SECTION 6.07 Investment Company Act; Margin Regulations.
(a) Neither any Obligor nor any of its Restricted Subsidiaries is, or is regulated as, an “investment company,” as such term is defined in the Investment Company Act of 1940 (as adopted in the United States), as amended.
(b) Neither any Obligor nor any of its Restricted Subsidiaries is engaged principally, or as one of its important activities, in the business of extending credit for the purpose of purchasing or carrying any “margin stock” as defined in Regulation U. No part of the proceeds of the Loans made to the Borrowers will be used to purchase or carry any such margin stock or to extend credit to others for the purpose of purchasing or carrying any such margin stock (except that WIL-Ireland and any of its Restricted Subsidiaries may purchase the common stock of WIL-Ireland, subject to compliance with applicable law and provided that following the application of the proceeds of each Borrowing, not more than 25% of the value of the assets (either of the applicable Borrower only or of WIL-Ireland and its Subsidiaries on a consolidated basis) subject to any restriction contained in any Loan Document is comprised of “margin stock”
as defined in Regulation U, including such purchased common stock of WIL-Ireland) or for any purpose that violates, or is inconsistent with, the provisions of Regulation T, U or X.
SECTION 6.08 ERISA.
(a) Each Obligor and each ERISA Affiliate has maintained and administered each Plan in compliance with all applicable laws, except for such instances of noncompliance as have not resulted in and would not reasonably be expected to have a Material Adverse Effect.
(b) No ERISA Event has occurred or is reasonably expected to occur that, when taken together with all other such ERISA Events for which liability is reasonably expected to occur, could reasonably be expected to have a Material Adverse Effect.
SECTION 6.09 Tax Returns and Payments. Each Obligor and each Restricted Subsidiary has caused to be filed all United States federal income Tax returns and other material Tax returns, statements and reports (or obtained extensions with respect thereto) which are required to be filed and has paid or deposited or made adequate provision in accordance with GAAP for the payment of all Taxes (including estimated Taxes shown on such returns, statements and reports) which are shown to be due pursuant to such returns, except (a) for Taxes whose amount, applicability or validity is being contested in good faith by appropriate proceedings and for which adequate reserves have been established in accordance with GAAP and (b) where the failure to pay such Taxes (collectively for the Obligors and the Restricted Subsidiaries, taken as a whole) would not have a Material Adverse Effect.

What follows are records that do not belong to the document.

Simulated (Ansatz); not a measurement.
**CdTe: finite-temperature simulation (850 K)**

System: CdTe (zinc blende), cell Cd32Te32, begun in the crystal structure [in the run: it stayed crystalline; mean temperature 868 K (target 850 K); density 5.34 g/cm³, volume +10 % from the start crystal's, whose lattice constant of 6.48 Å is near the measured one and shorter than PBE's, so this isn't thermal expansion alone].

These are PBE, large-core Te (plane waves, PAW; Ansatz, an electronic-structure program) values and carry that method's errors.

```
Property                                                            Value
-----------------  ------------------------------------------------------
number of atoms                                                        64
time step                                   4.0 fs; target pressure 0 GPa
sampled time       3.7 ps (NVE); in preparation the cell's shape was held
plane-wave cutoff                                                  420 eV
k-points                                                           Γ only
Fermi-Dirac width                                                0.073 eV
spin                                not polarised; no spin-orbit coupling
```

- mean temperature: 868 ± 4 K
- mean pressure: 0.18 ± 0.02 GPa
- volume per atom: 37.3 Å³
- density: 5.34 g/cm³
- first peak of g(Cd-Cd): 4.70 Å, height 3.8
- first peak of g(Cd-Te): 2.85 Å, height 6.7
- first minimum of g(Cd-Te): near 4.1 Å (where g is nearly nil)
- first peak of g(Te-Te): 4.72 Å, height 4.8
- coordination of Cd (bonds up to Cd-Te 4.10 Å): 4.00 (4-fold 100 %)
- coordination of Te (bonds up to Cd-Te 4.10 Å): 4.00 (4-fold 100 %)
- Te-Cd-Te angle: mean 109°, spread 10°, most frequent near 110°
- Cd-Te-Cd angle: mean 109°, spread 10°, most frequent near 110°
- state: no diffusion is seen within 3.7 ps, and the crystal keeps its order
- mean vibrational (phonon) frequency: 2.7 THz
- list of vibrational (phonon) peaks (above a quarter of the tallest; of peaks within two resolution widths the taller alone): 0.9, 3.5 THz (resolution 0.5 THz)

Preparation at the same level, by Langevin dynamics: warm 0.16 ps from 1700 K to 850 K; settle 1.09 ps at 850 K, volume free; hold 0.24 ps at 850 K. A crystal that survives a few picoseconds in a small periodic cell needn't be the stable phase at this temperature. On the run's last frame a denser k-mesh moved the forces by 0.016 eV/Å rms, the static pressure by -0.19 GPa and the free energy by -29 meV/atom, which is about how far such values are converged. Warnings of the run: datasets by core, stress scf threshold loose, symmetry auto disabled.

SECTION 6.10 Requirements of Law.
(a) The Obligors and each of their Restricted Subsidiaries are in compliance with all Requirements of Law, applicable statutes, regulations and orders of, and all applicable restrictions imposed by, all Governmental Authorities in respect of the conduct of their businesses and the ownership of their property, except for instances in which the failure to comply therewith, either individually or in the aggregate, would not have a Material Adverse Effect.
(b) Except with respect to any matters that, individually or in the aggregate, could not reasonably be expected to result in a Material Adverse Effect, neither WIL-Ireland nor any of its Subsidiaries (i) has failed to comply with any Environmental Law or to obtain, maintain or comply with any permit, license or other approval required for the conduct of WIL-Ireland’s or any of its Subsidiaries’ business under any Environmental Law, (ii) is liable for any Environmental Liability, (iii) has received notice of any claim with respect to any Environmental Liability or (iv) has knowledge of any facts or circumstances that would give rise to any Environmental Liability.
SECTION 6.11 No Default. No Default or Event of Default has occurred and is continuing.
SECTION 6.12 Anti-Corruption Laws and Sanctions. Each Obligor Party has implemented and maintains in effect policies and procedures designed to ensure compliance by such Obligor Party, its Subsidiaries and their respective directors, officers, employees and agents
with Anti-Corruption Laws and applicable Sanctions, and such Obligor Party, its Subsidiaries and their respective officers and employees and, to the knowledge of such Obligor Party, its directors and agents, are in compliance with Anti-Corruption Laws and applicable Sanctions in all material respects. None of (a) each Obligor Party, any Subsidiary of such Obligor Party or any of their respective directors, officers or employees, or (b) to the knowledge of each Obligor Party, any agent of such Obligor Party or any Subsidiary of such Obligor Party that will act in any capacity in connection with or benefit from the credit facility established hereby, is a Sanctioned Person. No Borrowing, nor the use of proceeds of the Loans, the Letters of Credit or any other transaction contemplated by the Credit Agreement will violate any Anti-Corruption Laws or any Sanctions applicable to any party hereto.
SECTION 6.13 Properties.
(a) Each of WIL-Ireland and its Restricted Subsidiaries has good title to, or valid leasehold interests in, all its real and personal property material to its business, except for (i) Liens permitted by Section 8.04 and (ii) minor defects in title that do not interfere with its ability to conduct its business as currently conducted or to utilize such properties for their intended purposes.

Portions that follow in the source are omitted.